(NEAREST POSTCODE EX6 8JQ)
It was on the very first night of our holiday in Devon that our humans brought us down to see the estuary of the river Exe.
Being the middle of June, the weather was warm and barmy, and the sun was not due to set until very late.
As we walked through the Powderham Estate to reach it, we caught tantalising glimpses of the water glistening in the late evening sunshine, but we had to walk over a rather robust railway bridge before we actually reached the shoreline. This bridge seemed to creak and groan as we trotted over it. I, for one, was glad when we reached the other side. But, it was well worth it and Bruno rushed to the sea wall to get a closer view.
The Exe Estuary is a very special place and has been given all kinds of legal designations
– it is a Site of Special Scientific Interest (SSSI); a Special Protection Area (SPA) and a Ramsar (wetland site). All of these designations are important to ensure the protection of the many thousands of waterfowl and waders that make this place their home for all or just part of the year. Some of the birds like the dark bellied Brent goose, Branta bernicla ,travel thousands of miles from Siberia to spend their winters here. Interestingly, the specific name ‘bernicla’ relates to a time when humans had no concept of migration, so when the geese abruptly disappeared every summer, humans were convinced that the birds had turned into barnacles.

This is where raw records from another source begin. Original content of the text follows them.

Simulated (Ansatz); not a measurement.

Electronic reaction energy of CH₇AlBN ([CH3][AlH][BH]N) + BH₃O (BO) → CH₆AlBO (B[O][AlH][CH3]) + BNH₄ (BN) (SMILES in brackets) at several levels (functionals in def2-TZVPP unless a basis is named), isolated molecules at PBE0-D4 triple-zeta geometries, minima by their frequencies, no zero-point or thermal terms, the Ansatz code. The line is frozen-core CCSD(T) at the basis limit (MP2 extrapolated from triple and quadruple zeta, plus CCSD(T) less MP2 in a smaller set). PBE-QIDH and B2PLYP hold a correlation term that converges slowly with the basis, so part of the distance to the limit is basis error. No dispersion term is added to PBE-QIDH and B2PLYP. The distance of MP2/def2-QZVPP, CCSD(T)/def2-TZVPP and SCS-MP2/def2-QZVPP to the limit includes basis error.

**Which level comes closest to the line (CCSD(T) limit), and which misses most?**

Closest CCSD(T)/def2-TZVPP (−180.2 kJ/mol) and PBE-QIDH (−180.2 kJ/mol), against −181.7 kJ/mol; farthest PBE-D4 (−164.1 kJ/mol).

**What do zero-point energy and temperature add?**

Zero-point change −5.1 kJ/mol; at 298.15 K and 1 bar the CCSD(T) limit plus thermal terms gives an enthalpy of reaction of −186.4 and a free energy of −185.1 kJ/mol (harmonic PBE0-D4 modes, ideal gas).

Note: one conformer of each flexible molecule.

It is about 7km from Exeter to the mouth of the Exe, and as the river flows to the sea it widens. At its mouth, it is protected by a long sandy spit called Dawlish Warren and this is another very special place with even more levels of protection.
It was beautiful looking across the estuary. The lights of the houses and settlements along its banks reflected in the water and, as the tide was not fully in , large expanses of sand and mud rose, like islands, above the water’s surface exposing slim fronds of green eelgrass – a food favoured by the Brent geese visitors. The water smelt different to anything that I had ever smelt before, and Bruno and I longed to just plunge into it, but Julie held tightly on to us. It would be all so easy for us to disturb the resident wildlife without us even realising it.
Within the sediment itself there are vast numbers of small animals such as lugworms, cockles, razor shells and sea potatoes (which are small brown furry looking sea urchins). These rich pickings are a vital reason why the Exe is favoured by so many waders and waterbirds. The Exe Estuary Management Partnership estimate that each cubic metre of Exe mud has the same calorific value as eating 14 Mars bars – I think Julie would prefer the chocolate!!
On a warm summer evening like tonight, the Exe looks calm and tranquil, and these conditions prevail even in the winter. In the most dreadful of weathers, it provides a safe refuge and refuelling station for many birds just passing through as well as those which have come to stay.
Over the years, the fortunes of many of our British birds have risen and fallen according to changes in human activity. One such bird, the Avocet, the familiar logo for the R.S.P.B (Royal Society for the Protection of Birds) was in severe decline but today it frequents the Exe in ever increasing numbers. It owes its success to the days during the second world war when the East Anglian beaches were flooded to prevent invasion. The reduced disturbance enabled it to successfully breed once again. This distinctive black and white bird is just one of hundreds of different species of bird which can be seen here. They use their upturned beak to sweep through the water, loosen the sediment and dislodge the invertebrates that make up their diet. They also have very keen eyesight and where the water is particularly clear they can catch their prey by sight.
All told – over 10,000 wildfowl and 20,000 waders call the Exe their home in the winter but that doesn’t mean that the estuary is ‘empty’ in the summer.
On the lovely June evening that we visited the Exe estuary there was plenty of bird activity both on the islands of sand and mud, on the foreshore and in the rough ground and marshes. On our way home on our first sortie to the water’s edge we saw the ghostly white shape of a barn owl silently hunting low over the vegetation.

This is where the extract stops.